Most police officers don’t live in the cities they serve.

I was intrigued by Nate Silver’s fantastic post on his blog FiveThirtyEight titled Most Police Don’t Live In The Cities They Serve.

Silver writes:

In Ferguson, Missouri, where protests continue following the shooting of a teenager by a police officer this month, more than two-thirds of the civilian population is black. Only 11 percent of the police force is. The racial disparity is troubling enough on its own, but it’s also suggestive of another type of misrepresentation. Given Ferguson’s racial gap, it’s likely that many of its police officers live outside city limits.

This metric is heavily dependent on race. Black and Hispanic police officers are more likely to reside in the cities they serve than white officers.

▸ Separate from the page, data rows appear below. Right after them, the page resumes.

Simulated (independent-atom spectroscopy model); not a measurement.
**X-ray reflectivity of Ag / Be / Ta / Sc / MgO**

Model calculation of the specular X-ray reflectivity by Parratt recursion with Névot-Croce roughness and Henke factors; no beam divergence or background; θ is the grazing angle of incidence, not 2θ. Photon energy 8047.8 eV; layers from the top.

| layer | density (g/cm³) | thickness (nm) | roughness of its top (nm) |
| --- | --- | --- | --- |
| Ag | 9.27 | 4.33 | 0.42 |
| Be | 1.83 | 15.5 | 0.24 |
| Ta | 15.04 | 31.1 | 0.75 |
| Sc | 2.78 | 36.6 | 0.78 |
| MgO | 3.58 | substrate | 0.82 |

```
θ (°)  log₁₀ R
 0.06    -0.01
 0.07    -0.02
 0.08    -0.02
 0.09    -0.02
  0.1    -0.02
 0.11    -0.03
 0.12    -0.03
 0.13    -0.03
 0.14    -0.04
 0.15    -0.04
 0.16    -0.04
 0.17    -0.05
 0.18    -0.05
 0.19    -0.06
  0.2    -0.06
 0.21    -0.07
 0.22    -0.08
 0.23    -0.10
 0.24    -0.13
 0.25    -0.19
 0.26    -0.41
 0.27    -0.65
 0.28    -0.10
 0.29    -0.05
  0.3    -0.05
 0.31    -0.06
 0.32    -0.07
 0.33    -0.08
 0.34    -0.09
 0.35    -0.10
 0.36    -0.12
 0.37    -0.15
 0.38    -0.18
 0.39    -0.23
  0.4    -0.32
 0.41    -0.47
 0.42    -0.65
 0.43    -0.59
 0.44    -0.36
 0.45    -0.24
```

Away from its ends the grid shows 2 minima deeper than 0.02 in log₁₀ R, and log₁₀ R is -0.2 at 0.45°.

This data comes from the U.S. Equal Employment Opportunity Commission (EEOC) and the Census Bureau, which together provide detail on the racial composition of government workers in large American cities. We were alerted to the data set by a Washington Post analysis of the racial demographics of each city’s police force. The census data also includes detail on how many police officers live in the cities where they serve.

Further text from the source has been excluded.